For locals and beyond, the Los Angeles Forum for Architecture and Urban Design has a simple aim—highlight what makes L.A.'s architecture and urbanism discourse special, and what it can teach the rest of the world. Seasonally, LA Forum draws on its own board members and reaches into the community to publish a newsletter under a single theme or proposition.
For the nonprofit's Summer 2016 issue, board member Orhan Ayyüce curated thoughts from five contributors—some architectural, some not—in an attempt to “avoid the usual premeditated and often templated conversations about architecture and urban design.”
Alongside pieces from architect Victor Jones, artist William Leavitt, architect Ilaria Mazzoleni, and urban geographer Rob Sullivan, Ayyüce conducted an interview with actor Bob Wisdom, featured in its entirety as our Screen/Print. Wisdom grew up in Washington, D.C., and spent time in Baltimore before moving to New York for university. He now lives in Los Angeles, and in nearly thirty years of acting, is perhaps best known for his role as Howard “Bunny” Colvin in HBO’s The Wire.

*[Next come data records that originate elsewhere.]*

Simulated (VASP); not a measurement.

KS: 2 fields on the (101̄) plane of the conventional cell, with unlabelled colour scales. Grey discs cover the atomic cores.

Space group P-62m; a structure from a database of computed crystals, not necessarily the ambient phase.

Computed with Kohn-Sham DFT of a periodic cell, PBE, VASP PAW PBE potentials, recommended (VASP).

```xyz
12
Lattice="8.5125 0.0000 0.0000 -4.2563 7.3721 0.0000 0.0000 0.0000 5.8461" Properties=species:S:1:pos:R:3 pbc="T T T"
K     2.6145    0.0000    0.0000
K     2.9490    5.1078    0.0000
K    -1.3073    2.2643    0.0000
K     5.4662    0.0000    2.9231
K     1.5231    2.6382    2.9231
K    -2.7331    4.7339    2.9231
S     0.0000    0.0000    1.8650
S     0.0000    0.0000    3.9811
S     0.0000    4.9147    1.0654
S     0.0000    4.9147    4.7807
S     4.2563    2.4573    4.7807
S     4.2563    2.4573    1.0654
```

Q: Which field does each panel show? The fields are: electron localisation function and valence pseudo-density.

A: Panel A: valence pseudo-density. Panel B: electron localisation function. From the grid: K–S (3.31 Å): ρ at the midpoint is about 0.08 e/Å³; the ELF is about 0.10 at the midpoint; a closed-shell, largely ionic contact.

Orhan Ayyüce sat down with Wisdom, to speak about the show’s depiction of race and crime in American cities, as well as the actor’s own observations on east vs. west coast urbanisms.
City Takes: Orhan Ayyüce interviews Bob Wisdom
The TV series The Wire has a big following amongst architects because it focuses on urban issues. I was wondering if you guys had any kind of discussion about this on the set?
That’s interesting. I don’t know if there were conversations between myself and the other actors. The producers, Ed Burns and George Pelecanos had a vision in their own work as artists. Pelecanos writes about the urban condition in Washington D.C., with very detailed and specific backdrops in his story. And then there was Ed Burns who knew the Baltimore schools, knew the Baltimore police force, and knew these issues. So, he was one of the architects who shaped the story.
We would have reflective conversations. But amongst the cast, all of us knew these conditions in our blood. We never spoke of them specifically, but myself with Frankie Faison, who played the Police Commissioner, or with Andre Royo, who played Bubbles, or the other characters, we go into a scene with the comfort on those locations because it was something that we just knew. We were turned on differently.
And we would call them our homes. We never perceived them growing up as projects and ghettos.An interesting case was the woman who played Snoop, Felicia Pearson, who came in the fourth year. She came into the story just through a chance meeting with Michael K. Williams who played Omar, and he said I’m going to bring you to the show and introduce you. She had never really done any real acting before, but she knew that world so deeply and was a part of it, then, bang! He dropped her in and she never missed a beat. The acting was not a challenge at all because she could actually be that part. I remember my first day going in as Bunny, and I sat in the trailer with two of the executive producers and I didn’t know where the story was going, but they took the time to talk me through this first episode. And then, we went out on location. I walked into this housing project, and the story line was that a young boy was accidentally shot in the line of fire and killed; that triggered a lot of frustrations for Bunny Colvin. I remember walking in there, and it flipped me back to when I was growing up, and my cousins lived in these kinds of housing projects that we have in Washington, then in Baltimore, where there were just these split-level, four-unit buildings scattered throughout the complex. And we would call them our homes. We never perceived them growing up as projects and ghettos. I didn’t perceive projects on the scale that the way that they’re spoken about in American culture until I got to New York in college. And then I saw these huge high-rises, you know, 40-story, 50-story monoliths.
How does The Wire deal with the political handling of the projects?
David Simon (the head writer, creator of The Wire) clearly describes the inherent ironies, the conflicts, the contradictions that certain policies have, and they get manipulated by those in power, and that’s how poor people get destroyed by mistakes. And that’s what kept us all there. Now, in terms of solution, I don’t think anybody’s made a show about solutions.
Wasn’t the power of the show that fact that it didn’t offer solutions?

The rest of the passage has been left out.